After a very tentative attempt at growing some of my own vegetables last year I decided that the following spring I would dig a little deeper and really have a proper try at it. Cut to this year and I am the proud cultivator of my very own amazing veg patch. Let me make one thing clear: I am an absolute rubbish gardener and know absolutely nothing about how, why or when particular vegetables grow. So when I say ‘amazing veg patch’ what I actually mean is that I planted some things in the ground and they didn’t die.
In fact, it seems that Mother Nature truly is the alpha matriarch and so save taking to my veg patch with a blow torch, there is almost nothing I could do to stop her helping my veg to burst through the soil, little leaves aimed skyward, and just grow, and grow, and grow. I love it. Why did no one tell me about this before? I was under the impression that you had to be at one with nature in order to persuade the garden flora to do what you wanted. But it seems that if you leave them be, weed occasionally and water a lot, then magical things can happen on a little vegetable plot.
So here I am with some very green rich pickings and a literal field of fresh herbs. There is so much you can do with leafy herbs: throw them in salads, stir them through buttered pasta or seasoned quinoa, use them to coat roasted meats or make pesto, add to soups at the last minute or simply tear up and throw over whatever it is you have just made. But I have to say that Salsa Verde is by far one of my favourite ways of using bunches of fresh, fragrant herbs.
The making of Salsa Verde is so simple and you can use whatever combination of herbs you like, though I would avoid the woodier variety and I nearly always begin with a large bunch of flat leaf parsley. I adore capers so tend to use a lot, you can use your own judgement but I recommend using the smaller variety for this, preferably the salted type rather than those stored in vinegar.
When something so simple is so pungent and powerful I think it should stand proud and uninterrupted so I have served it here with some simply roasted chicken breasts, a light marinade coating their skins. Salsa Verde is also delicious when served with lamb, beef, fish or roasted beetroot and peppers. You will find it can survive for a few days in the fridge but it is best eaten on the day of its making.
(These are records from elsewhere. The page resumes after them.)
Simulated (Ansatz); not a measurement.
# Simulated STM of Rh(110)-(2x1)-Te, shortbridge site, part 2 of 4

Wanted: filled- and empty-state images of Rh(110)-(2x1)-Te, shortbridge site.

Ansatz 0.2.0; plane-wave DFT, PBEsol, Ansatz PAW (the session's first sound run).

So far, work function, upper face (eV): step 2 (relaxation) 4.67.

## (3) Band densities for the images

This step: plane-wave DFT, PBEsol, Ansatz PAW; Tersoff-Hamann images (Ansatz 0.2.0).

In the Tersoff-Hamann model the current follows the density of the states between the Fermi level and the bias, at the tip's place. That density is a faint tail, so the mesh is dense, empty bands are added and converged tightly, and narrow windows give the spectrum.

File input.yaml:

SUMMER CHICKEN WITH SALSA VERDE
4 chicken breasts (skin on)
2 tbsp butter replacement (Pure Sunflower Spread)
2 heaped tsp soft brown sugar
1 tsp sea salt flakes
A good grinding of black pepper
1tbsp lemon juice
For the Salsa Verde
A large bunch of flat leaf parsley
A small bunch of coriander
A small bunch of chives
A small bunch of marjoram leaves
3 tbsp capers (drained or rinsed)
The juice and zest of ½ a lemon
6 tbsp extra virgin olive oil
Preheat the oven to 200c (180c Fan). In a small bowl, cream together the butter replacement, sea salt, soft brown sugar and black pepper until combined. Take each chicken breast and make three diagonal cuts, about 1 cm deep, along its length. Rub the butter marinade into each breast, ensuring you get in to all the cuts and crevices, place on a plate and pour over the lemon juice, leave to marinade for 10 minutes or so.
Meanwhile, place the fresh herbs, oil, capers and lemon in to a food processor, season well and blitz very briefly so that you are left with a coarse herb salsa. Alternatively, chop all the ingredients roughly by hand until they are the desired texture. Cover the salsa and refrigerate until ready to use.
Place the chicken breasts in a small roasting tin and roast in the oven for 14 minutes or until crisp on top and the juices run clear. Remove the chicken from the oven, rest for 5 minutes and then slice in to widths, serve with a large spoonful of salsa verde on the side.